15:56 PM, 7th August 2013, About 8 years ago

It is by no means certain that if and when UC comes in - if and when it ever does universally - that LHA will be paid direct to Landlords once a tenant is 8 weeks in arrears.

In the original proposals and indeed scheme as piloted it was removed as an option, then in the latest pilot areas it has been reintroduced and so Landlords can seek direct payment once the tenant is 8 weeks adrift.

Note the word "seek" it used to be an automatic right and the LL could oblige the HB office to pay it in thoise circumstances. I am not so sure now that it is something a LL can demand, the LHA office may still have discretion as to whether to pay it direct.

The vulnerable category of course still exists.

But back to LHA and direct payments when tenants are 8 weeks in arrears. I warned several months ago when this change was announced in the latest pilots, and RLA and NLA and so on were shouting it from the rooftops that Govt had at last seen sense on something, that it is still by no means certain when the eventual final version of UC is rolled out that the provision for direct payment will be in there.

Or if it is that it is not something a LL can demand, only seek.
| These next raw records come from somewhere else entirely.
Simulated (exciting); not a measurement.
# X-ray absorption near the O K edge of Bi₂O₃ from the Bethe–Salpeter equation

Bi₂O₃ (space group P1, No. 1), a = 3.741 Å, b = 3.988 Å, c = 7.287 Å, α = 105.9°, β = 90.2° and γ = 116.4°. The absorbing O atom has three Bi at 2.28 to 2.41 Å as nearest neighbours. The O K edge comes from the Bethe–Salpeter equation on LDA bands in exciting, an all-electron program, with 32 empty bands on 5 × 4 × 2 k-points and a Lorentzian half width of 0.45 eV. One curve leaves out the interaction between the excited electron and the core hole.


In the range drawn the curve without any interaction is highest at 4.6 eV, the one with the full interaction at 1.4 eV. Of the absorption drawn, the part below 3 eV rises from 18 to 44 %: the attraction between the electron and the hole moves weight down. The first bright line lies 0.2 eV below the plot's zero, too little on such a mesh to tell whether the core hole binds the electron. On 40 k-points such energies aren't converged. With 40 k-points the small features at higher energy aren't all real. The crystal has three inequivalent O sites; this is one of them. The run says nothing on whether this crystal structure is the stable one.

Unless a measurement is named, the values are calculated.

There are many others far better versed in the murky, complex world of LHA than me, Mary Latham and Ben Reeve among them, but if I was a LL and was concerned about the possibility of losing direct payment in all circvumstances on LHA tenancies I'd proceed with caution until the issue becomes much clearer, and preferably set in tablets of stone - either way.

by Steve

18:12 PM, 7th August 2013, About 8 years ago

The problem is your tenant receives a prescribed benefit (income support, Job seekers, Employment support allowance). However, if your tenant was to start working (either for a firm or self employed) as long as the work was seen as "proper work", then NO benefit cap! Easy way out!

by James Noble

18:39 PM, 7th August 2013, About 8 years ago

Reply to the comment left by "Puzzler " at "07/08/2013 - 15:44":

I have sympathy with Paul's comments. When you read comments like - 'when they've had it for years, they've got used to it.' It's time for a change. This woman is getting more money than I earn as a school teacher (with five children). My brother is a care-worker with severely disabled folk - £16,000 a year. 'Nuff said.

by Ian Ringrose

18:53 PM, 7th August 2013, About 8 years ago

This looks like a clear case of a tenant deciding that there are other things more important than rent to spend money on. I think a section 8 notice and action is required.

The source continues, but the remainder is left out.